What is CD-i?

CD-i is an acronym which stands for Compact Disc Interactive or Interactive Compact Disc. CD-i uses the same basic Compact Disc as an Audio CD, a Video CD or a CD-ROM. All these systems use the same Compact Disc to store digital information. However each system retrieves and uses that information in a different way. A CD Audio player will read the Digital Audio files and play them through a Compact Disc Audio player.A Video CD will not only read Digital Audio files but Digital Video files as well. It then plays these files as Sound and Video on a Television using a Video CD player.CD-i also does this, but goes one stage further and adds Interactivity to the program. Now either the user can determine which order the files are read, or the software, which is also recorded on the disc can control the interactivity. For example, if the program asks a multiple choice question, what it does next can be determined by the answer the user gives. This basically gives the CD-i user control over what they see and in which order. The CD-i system uses a CD-i player to read the files and like Video CD, also displays them on an ordinary Television. Because a CD-i player has only one function in life, to read and display CD-i files it is very simple to operate, very reliable and relatively low in price considering the quality of the output.

Then there is CD-ROM. So why is a CD-ROM different? Well a CD-ROM or 'Read Only Memory' is designed to work with a Computer, which reads the files, processes them and displays them on a Computer Monitor. A Computer is capable of many tasks and comes in many different types, formats and speeds. CD-ROMs can either be made for a specific type and speed computer, in which case that is the only one they will play on, or they can be made down to the lowest common denominator and run on several different types of computer, but at a lower standard of output.

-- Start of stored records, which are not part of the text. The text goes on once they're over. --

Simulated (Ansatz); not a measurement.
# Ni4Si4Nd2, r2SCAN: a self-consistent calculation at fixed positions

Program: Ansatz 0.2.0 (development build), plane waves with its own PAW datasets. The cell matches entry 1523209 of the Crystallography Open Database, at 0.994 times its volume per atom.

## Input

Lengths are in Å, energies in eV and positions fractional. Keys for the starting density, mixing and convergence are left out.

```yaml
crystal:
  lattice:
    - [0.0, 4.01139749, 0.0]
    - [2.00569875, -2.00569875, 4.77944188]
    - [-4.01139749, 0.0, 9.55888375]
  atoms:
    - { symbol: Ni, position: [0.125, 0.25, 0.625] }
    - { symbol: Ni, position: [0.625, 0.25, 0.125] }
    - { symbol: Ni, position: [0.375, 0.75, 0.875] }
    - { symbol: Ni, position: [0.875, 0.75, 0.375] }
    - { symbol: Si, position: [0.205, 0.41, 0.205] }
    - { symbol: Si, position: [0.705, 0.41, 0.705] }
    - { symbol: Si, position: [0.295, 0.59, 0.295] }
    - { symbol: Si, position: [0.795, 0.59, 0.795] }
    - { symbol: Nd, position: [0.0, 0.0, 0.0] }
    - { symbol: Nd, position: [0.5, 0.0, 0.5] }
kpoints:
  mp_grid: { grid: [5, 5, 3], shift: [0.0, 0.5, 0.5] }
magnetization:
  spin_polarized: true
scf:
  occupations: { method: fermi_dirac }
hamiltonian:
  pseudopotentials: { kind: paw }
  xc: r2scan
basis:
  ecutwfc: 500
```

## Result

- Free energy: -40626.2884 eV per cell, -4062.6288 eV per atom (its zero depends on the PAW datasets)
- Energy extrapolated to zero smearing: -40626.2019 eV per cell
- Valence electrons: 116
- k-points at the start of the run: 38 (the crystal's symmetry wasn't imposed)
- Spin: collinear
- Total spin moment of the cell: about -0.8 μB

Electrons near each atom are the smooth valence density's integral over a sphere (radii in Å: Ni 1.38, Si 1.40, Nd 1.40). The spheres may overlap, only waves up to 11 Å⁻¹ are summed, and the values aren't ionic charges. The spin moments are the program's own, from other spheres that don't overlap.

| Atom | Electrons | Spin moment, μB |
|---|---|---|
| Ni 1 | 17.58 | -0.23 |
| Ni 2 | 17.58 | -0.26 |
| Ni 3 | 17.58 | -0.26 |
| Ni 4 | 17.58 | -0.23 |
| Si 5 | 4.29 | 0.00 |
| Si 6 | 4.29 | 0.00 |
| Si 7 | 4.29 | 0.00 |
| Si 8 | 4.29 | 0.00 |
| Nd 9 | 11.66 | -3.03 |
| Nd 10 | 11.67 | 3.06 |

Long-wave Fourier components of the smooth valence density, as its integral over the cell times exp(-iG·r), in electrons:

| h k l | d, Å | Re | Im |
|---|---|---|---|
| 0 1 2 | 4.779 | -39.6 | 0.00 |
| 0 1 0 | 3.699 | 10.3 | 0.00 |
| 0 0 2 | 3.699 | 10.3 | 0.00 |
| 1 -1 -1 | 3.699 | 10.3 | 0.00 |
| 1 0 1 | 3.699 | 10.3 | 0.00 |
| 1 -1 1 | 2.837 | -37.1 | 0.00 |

The most obvious example of this is the way the systems show Video. For CD-i the Video is encoded as an MPEG stream and any CD-i player fitted with a Digital Video Cartridge,(They come standard that way now) can play that MPEG stream at 32 frames per second using the full size Television screen, no matter how large. Computers on the other hand, have to use various different types of video most of them very low standard, having either quarter screen size, or half speed (15 frames per second), most computer do both. The results are very unsatisfactory. Some computers are able to play Full Motion MPEG at full screen size, these are still quite rare and very expensive.Annother difference is simplicity of use. Almost every body can place the CD-i disc into a CD-i player and it will work. Very few of us are able to do the same with a CD-ROM in a computer. In short CD-i is a Television Bases multimedia system created for people who prefer Television to Computers and for those of us looking for a platform which is simple, low cost, an International Standard and which we and our users can install and operate without training or being an Einstein.